Let’s see how you would manage a project with poetry (you can visit this page for installation instructions): - First, a very useful command is poetry new: it creates a whole project structure that follows best practices, which helps standardise your code organisation. It will also create the pyproject.toml file in which you can fill metadata information (authors, etc.), a lockfile, and a virtual environment in a system cache directory (at the moment of writing, for Linux users, this was ~/.cache/pypoetry/virtualenvs/). You can create your new project with: sh poetry new myproject - The idea now is you can use the virtual environment simply by running poetry commands. For example, to add a new dependency, run: sh cd myproject poetry add numpy==2.0.0 This will not only install the package in the virtual environment, but also update the pyproject.toml file with the new dependency, and record all changes in the poetry.lock lockfile. - Once you have added all your dependencies, you can run a script of your project with: sh poetry run python myscript.py Which will run the script in the virtual environment. If you prefer to have a shell with the virtual environment activated, as was the case with venv and conda, you can run: sh poetry shell - If you clone a repository that uses poetry, you can create an environment and install all the dependencies simply by running: sh poetry install This will use the lockfile if it is available, or the dependencies listed in pyproject.toml if not.

Note that when you are in the environment, you can still use pip commands as usual. However, these will not update the pyproject.toml file and your dependencies might become inconsistent with your environment! Please never do that then.

As you can see, poetry is very convenient because it removes some repetitive tasks, forces you to use better practices, and allows you to easily share your project simply by including the pyproject.toml and poetry.lock files in your repository. Given all these advantages, I hope you see there is virtually no reason to stick to pure pip or conda-based managements!
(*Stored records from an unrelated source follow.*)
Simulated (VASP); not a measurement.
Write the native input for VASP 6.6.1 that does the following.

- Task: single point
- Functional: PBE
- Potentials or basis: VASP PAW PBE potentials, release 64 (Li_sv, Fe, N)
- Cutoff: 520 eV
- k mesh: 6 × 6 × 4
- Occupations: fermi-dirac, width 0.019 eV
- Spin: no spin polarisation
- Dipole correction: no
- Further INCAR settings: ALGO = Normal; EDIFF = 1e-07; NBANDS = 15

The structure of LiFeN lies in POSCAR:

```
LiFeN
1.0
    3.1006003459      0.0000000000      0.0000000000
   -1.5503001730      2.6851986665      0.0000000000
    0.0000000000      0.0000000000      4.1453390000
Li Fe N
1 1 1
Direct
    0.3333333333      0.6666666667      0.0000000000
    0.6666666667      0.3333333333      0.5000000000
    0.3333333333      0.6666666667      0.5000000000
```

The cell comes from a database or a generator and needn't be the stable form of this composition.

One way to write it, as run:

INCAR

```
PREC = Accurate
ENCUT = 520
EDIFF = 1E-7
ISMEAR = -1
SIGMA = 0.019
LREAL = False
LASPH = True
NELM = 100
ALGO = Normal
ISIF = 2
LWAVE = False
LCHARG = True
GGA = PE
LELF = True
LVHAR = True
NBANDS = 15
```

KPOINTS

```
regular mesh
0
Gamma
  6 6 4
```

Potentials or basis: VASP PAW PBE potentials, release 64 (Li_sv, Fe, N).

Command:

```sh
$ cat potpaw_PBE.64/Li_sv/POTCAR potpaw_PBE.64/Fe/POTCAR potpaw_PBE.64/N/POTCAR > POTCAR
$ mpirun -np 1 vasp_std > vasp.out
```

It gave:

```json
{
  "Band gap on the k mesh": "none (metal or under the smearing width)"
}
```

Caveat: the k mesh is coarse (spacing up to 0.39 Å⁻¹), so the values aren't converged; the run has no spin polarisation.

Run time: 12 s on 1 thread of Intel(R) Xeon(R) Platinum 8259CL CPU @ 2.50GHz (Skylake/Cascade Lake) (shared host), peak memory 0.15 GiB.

Despite all its advantages, people found that poetry was still slow however (it is indeed written in python), which led to the development of fast alternatives like uv (written in Rust) and pixi (written in C++). These two tools are very similar to poetry however, so the reader can simply go check their documentation as well as the python package management Rosetta Stone I added in the appendix of this book. Note that the diffeence between uv and pixi is that uv is focused on using PyPI packages (like pip, and poetry) while pixi can also use conda packages, which can include compiled shared libraries. I hope this will help you choose the best package manager for your needs, but I can recommend starting with poetry if you are unsure.

Why is python package management so chaotic?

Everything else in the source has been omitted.